Graveslab, St. Patricksrock, Co. Tipperary
Co. Tipperary |
Tombs & Memorials
A limestone graveslab in the choir of Cashel Cathedral carries a square hole punched through its centre, roughly eighteen centimetres across, as though something was once anchored there or deliberately removed.
It is the kind of detail that makes a person stop and look more carefully at what might otherwise seem like a routine piece of funerary stonework.

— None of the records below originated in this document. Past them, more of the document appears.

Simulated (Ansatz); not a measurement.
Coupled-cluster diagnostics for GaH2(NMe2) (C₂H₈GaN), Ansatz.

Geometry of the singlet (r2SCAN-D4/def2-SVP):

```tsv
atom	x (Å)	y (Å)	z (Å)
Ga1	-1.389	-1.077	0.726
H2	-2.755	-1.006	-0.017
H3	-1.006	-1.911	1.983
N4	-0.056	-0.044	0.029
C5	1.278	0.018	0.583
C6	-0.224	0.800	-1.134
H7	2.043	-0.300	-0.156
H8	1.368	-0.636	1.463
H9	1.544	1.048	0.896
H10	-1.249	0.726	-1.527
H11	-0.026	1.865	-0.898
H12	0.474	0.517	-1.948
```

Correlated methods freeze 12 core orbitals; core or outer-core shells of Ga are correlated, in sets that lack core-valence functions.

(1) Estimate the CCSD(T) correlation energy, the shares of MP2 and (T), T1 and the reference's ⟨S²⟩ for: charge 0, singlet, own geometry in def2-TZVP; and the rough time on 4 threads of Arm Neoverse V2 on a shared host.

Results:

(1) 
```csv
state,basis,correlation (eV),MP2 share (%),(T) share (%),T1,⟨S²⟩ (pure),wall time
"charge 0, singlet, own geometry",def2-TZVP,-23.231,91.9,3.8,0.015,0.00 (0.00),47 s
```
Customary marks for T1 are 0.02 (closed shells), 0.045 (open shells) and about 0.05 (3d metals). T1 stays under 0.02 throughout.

The slab commemorates one Georgius Comyne of Wadinstowne, and is dated Anno Domini 1633, placing it firmly in the early seventeenth century. The Latin inscription, rendered in Roman capitals within a double-line border, reads in full as transcribed by Fitzgerald in 1903: HIC IACET GEORGIUS COMYNE DE WADINSTOWNE, followed by the date given in the form ANNO A PARTU VIRGINIS, meaning the year from the birth of the Virgin, a phrasing that reinforces the Counter-Reformation Catholic milieu in which much of this stonework was produced. Towards the base of the slab, the Christogram IHS appears, a monogram derived from the Greek spelling of Jesus and widely used in Catholic devotional contexts from the medieval period onward. Fitzgerald considered this to be only the lower portion of a larger slab, suggesting the upper section had been lost, but the raised border runs continuously along the bottom edge beneath the IHS, which raises the possibility that the slab is in fact complete as it stands. The question has not been definitively resolved, and that ambiguity gives the object a quietly unresolved quality.